Depending on the model architecture the number of parameters and buffers might use less memory than the computed forward activations needed for the gradient calculation. This post explains it with an example.

Yes, using more layers, will create more intermediate activations, which need to be stored for the backward pass assuming you want to train the model.

Thanks for your reply and sorry for continuing with another question as I still don’t understand what’s going on. So I run the following code (which the class and function defined at the bottom of this post):

device2 = torch.device("cuda:" + str(2))
print(f'Before model memory:       {convert_size(torch.cuda.memory_allocated(device=device2))}')
res2 = BasicEnc(1, 1).to(device2)
print(f'After model memory:         {convert_size(torch.cuda.memory_allocated(device=device2))}')
x = torch.randn((batch_size, 1, 256, 256)).to(device2)
print(f'After input memory:        {convert_size(torch.cuda.memory_allocated(device=device2))}')


x1 = res2.initial_layer(x)
print(f'Stage: {0} memory:           {convert_size(torch.cuda.memory_allocated(device=device2))}')
x2 = res2.down1(x1)
print(f'Stage: {1} memory:           {convert_size(torch.cuda.memory_allocated(device=device2))}')
x3 = res2.down2(x2)
print(f'Stage: {2} memory:           {convert_size(torch.cuda.memory_allocated(device=device2))}')
x4 = res2.down3(x3)
print(f'Stage: {3} memory:           {convert_size(torch.cuda.memory_allocated(device=device2))}')
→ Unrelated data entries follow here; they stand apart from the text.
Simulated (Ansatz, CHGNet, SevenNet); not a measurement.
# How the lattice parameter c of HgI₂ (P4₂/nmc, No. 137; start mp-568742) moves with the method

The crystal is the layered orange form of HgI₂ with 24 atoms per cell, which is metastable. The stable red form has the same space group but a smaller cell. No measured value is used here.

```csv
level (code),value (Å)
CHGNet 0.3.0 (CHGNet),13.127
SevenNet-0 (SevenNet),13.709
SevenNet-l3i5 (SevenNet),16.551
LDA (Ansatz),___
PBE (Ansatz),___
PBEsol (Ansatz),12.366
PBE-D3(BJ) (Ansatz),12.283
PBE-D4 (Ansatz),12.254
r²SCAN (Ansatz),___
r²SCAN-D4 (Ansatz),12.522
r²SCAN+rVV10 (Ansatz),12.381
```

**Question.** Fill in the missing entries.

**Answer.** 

and I get the following output:

Before model memory:       0B
After model memory:        17.9 MB
After input memory:        18.9 MB
Stage: 0 memory:           274.91 MB
Stage: 1 memory:           450.91 MB
Stage: 2 memory:           538.91 MB
Stage: 3 memory:           582.92 MB

I know that the computational graph has to save all the intermediate values in order to backpropagate through it later which I guess should roughly double the memory consumption of each layer?. But why the jump from 19MB to 275 MB?

This is the code defining the model:

import torch
from torch import nn
import torch.nn.functional as F
from torch import cuda
import math

batch_size = 4

def convert_size(size_bytes):
    if size_bytes == 0:
        return "0B"
    size_name = ("B", "KB", "MB", "GB", "TB", "PB", "EB", "ZB", "YB")
    i = int(math.floor(math.log(size_bytes, 1024)))
    p = math.pow(1024, i)
    s = round(size_bytes / p, 2)
    return "%s %s" % (s, size_name[i])


class layeredConv(nn.Module):
    """
    Module to stack two convolutional layers
    """

    def __init__(self, in_channel, out_channel):
        super().__init__()
        self.layers = nn.Sequential(
            nn.Conv2d(in_channel, out_channel, kernel_size=3, stride=1, padding=1),
            nn.BatchNorm2d(out_channel),
            nn.ReLU(inplace=True),
            nn.Conv2d(out_channel, out_channel, kernel_size=3, stride=1, padding=1),
            nn.BatchNorm2d(out_channel),
            nn.ReLU(inplace=True)
        )

    def forward(self, x):
        return self.layers(x)


class downsample(nn.Module):
    """
    Module to implement the downsampling parts of the UNet and apply convolutional layers.
    """

    def __init__(self, in_channel, out_channel):
        super().__init__()
        self.layers = nn.Sequential(
            nn.MaxPool2d(kernel_size=2),
            layeredConv(in_channel, out_channel)
        )

    def forward(self, x):
        return self.layers(x)


class BasicEnc(nn.Module):
    def __init__(self, in_channel, out_channel, bilinear=None):
        super().__init__()

        self.in_channel = in_channel
        self.out_channel = out_channel

        self.initial_layer = layeredConv(in_channel, 64)
        self.down1 = downsample(64, 128)
        self.down2 = downsample(128, 256)
        self.down3 = downsample(256, 512)

It depends on the activation size which can be much larger than the model parameters, especially if you are using a ConvNet.
Here is an example:

import torch
import torch.nn as nn

device2 = torch.device("cuda")
print(torch.cuda.memory_allocated()/1024**2)
# 0.0

conv = nn.Conv2d(1, 512, 3, 1, 1).cuda()
print(torch.cuda.memory_allocated()/1024**2)
# 0.01953125

x = torch.randn((1, 1, 256, 256)).to(device2)
print(torch.cuda.memory_allocated()/1024**2)
# 0.26953125

out = conv(x)
print(torch.cuda.memory_allocated()/1024**2)
# 128.26953125

print(out.nelement() * out.element_size() / 1024**2)
# 128.0

The conv layer has only 5120 elements (conv.weight.nelement() + conv.bias.nelement()) while the output has 33554432 and will use more memory as seen in my example.